By SCOTT MCKIE B.P.
ONE FEATHER STAFF
The new EBCI Justice Center will be named in honor of a Cherokee Indian Police Department officer who gave his life in the line of duty. Officer Anthony “Tony” Edward Lossiah passed away on Oct. 6, 2015 from injuries sustained during an Aug. 11, 2015 incident, and Tribal Council passed (11-0) legislation during its regular session on Thursday, Jan. 7 to name the new Center the Anthony Edward Lossiah Justice Center.
“Tony was a good man,” said Francine Watty who spoke on Thursday on behalf of Lossiah’s family. “Tony was my nephew by marriage, but he was like a son to me. Over the years, we became very close. I’m grateful I had that privilege to know Tony.”
Lossiah’s injuries were sustained while assisting to locate a suspect wanted for larceny and armed robbery in several area counties. “Tony’s death emphasizes the inherent dangers that law enforcement officers face each and every day in our community, across the nation, and throughout the world,” states the legislation passed by Tribal Council. “Placing Tony’s name on the EBCI Justice Center would not only forever honor Tony and his family, it would also remind us how important our service truly is…”

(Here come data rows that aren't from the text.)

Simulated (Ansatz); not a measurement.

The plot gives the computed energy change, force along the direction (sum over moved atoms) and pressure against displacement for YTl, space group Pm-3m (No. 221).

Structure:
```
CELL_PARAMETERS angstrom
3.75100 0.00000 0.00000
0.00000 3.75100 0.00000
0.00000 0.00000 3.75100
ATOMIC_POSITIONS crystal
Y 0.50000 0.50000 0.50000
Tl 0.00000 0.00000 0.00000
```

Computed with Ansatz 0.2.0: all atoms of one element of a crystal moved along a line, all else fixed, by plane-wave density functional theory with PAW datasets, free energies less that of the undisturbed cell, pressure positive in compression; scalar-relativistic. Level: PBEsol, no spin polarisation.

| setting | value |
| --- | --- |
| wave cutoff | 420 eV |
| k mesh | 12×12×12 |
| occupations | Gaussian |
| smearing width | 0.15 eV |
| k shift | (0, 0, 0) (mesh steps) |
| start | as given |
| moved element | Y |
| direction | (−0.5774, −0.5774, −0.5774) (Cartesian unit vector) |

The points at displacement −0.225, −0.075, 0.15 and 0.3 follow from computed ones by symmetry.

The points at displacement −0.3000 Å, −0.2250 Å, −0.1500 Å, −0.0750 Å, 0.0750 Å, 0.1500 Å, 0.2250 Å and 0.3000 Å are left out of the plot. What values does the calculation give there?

Yellowhill Rep. B. Ensley made the motion to pass the legislation and remembered Lossiah as a good-natured man who was a friend to all in the Cherokee community. “He was a good all-around guy.”
CIPD Officer Ben Reed related that Lossiah’s name will also be added to the National Law Enforcement Officers Memorial in Washington, DC in May. “Tony’s file was accepted. His name will be placed on that wall in D.C.”
Reed also said Lossiah’s name will be entered into the American Police Hall of Fame and Museum in Titusville, Fla.
Yellowhill Rep. Anita Lossiah seconded the motion to pass and stated, “I knew Tony. He had a heart of gold. He paid the ultimate sacrifice for the public service that he provided to everyone for years. This is a very appropriate memorial for him and his life.”
Principal Chief Patrick Lambert said news of Lossiah’s death in October came as a shock. “I think every one of us probably thought that he was going to be ok. I know I did.”
He went on to praise Lossiah, “He was always a very quiet and humble man, and I will never forget him.”
During Lossiah’s 17-year career with the CIPD, he served in many capacities including: Patrol Officer, Juvenile Officer, Tribal Complex Security, and Child Victim Unit Detective.